The Far-Right Group Building a List of Pro-Palestine Activists to Deport

On January 29, Palestinian organizers in New York City gathered at a park for a 
vigil to mourn the one-year anniversary of the death of Hind Rajab, a 
6-year-old killed last year alongside her family and paramedics by the Israeli 
military in Gaza. At Zuccotti Park in lower Manhattan, attendees laid candles, 
alongside photos and art of Rajab. 

That same day, President Donald Trump signed an executive order titled 
“Additional Measures to Combat Anti-Semitism” that “demands the removal of 
resident aliens who violate our laws” and calls on the Department of Justice to 
“protect law and order, quell pro-Hamas vandalism and intimidation, and 
investigate and punish anti-Jewish racism in leftist, anti-American colleges 
and universities.” It comes on the heels of an earlier anti-immigration order 
signed during Trump’s first day in office that called for increased vetting and 
crackdowns on visa holders and people trying to enter the U.S. based on their 
political and cultural views.

Emboldened by the pair of orders, Betar U.S., the American branch of an 
international organization founded by the early Zionist writer and settler 
colonialist Ze’ev Jabotinsky in 1923, took to social media ahead of the vigil 
for Rajab, which it derogatorily dismissed as a “Jihad rally.” Betar invited 
its supporters to show up and “assist @ICEgov⁩ in deportation efforts,” 
promising to “document all attendees” to submit to the Trump administration as 
a part of his recent orders. 

At the vigil, a small group heckled attendees, yelling, “Show us your faces so 
we could get you deported” and “We’re with ICE,” then repeatedly chanting, 
“ICE, ICE, ICE,” according to video posted on the group’s accounts.

“We’re here for a 6-year-old girl,” one vigil attendee pleaded to an NYPD 
officer, before being drowned out by counter-protesters accusing them of a 
“fake genocide” and using “human shields.” After the vigil concluded, Betar 
claimed on social media to have identified the attendee using face-recognition 
technology and said it had reported him to the Department of Homeland Security.

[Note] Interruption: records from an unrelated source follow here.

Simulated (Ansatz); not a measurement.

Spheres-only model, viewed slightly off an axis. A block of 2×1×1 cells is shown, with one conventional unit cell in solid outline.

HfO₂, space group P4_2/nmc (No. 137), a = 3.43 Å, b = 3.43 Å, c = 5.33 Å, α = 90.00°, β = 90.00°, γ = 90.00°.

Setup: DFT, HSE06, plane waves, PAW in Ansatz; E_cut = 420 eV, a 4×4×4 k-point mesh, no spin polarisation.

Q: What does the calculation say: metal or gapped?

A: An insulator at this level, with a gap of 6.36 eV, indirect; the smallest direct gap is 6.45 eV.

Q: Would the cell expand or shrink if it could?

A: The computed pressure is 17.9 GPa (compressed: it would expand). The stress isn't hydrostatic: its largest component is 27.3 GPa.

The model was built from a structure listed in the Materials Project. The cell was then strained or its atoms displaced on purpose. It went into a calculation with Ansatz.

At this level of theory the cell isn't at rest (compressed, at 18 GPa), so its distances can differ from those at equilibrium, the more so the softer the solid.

Free speech experts and Muslim and Palestine solidarity advocates worry that 
such harassment and discrimination from Betar and other far-right groups will 
only spread thanks to Trump’s recent orders. Amid growing calls to deport 
political foes and defenders of human rights, they fear a new climate where 
political speech is silenced — and those brave enough to speak out risk severe 
punishment.

This conflation of speech critical to Israel with antisemitism or support of 
Hamas will do little to protect Jews in the United States from hate, said Jonah 
Rubin, with Jewish Voice for Peace, a progressive Jewish American group that 
advocates for Palestinian human rights.

“These policies have nothing to do with Jewish safety,” Rubin said. “The idea 
that these are about Jewish safety rather than about widespread censorship and 
attempt to shut down any and all dissent — whether it’s about Palestine, 
whether it’s about human rights, or whether it’s about other movements for 
social justice — this doesn’t hold up to even the slightest bit of scrutiny.”

The premise behind Trump’s more recent order is rooted in Project Esther: a 
treatise by the authors of Project 2025. The document was billed as “a 
blueprint to counter antisemitism” and offered strategies to target and silence 
critics of Israel, including deportation. A fact sheet about the executive 
order related by the Trump administration mirrored language from Project Esther 
and laid bare the order’s intent to “cancel the student visas of all Hamas 
sympathizers on college campuses,” vowing to deport “all the resident aliens 
who joined in the pro-jihadist protests.”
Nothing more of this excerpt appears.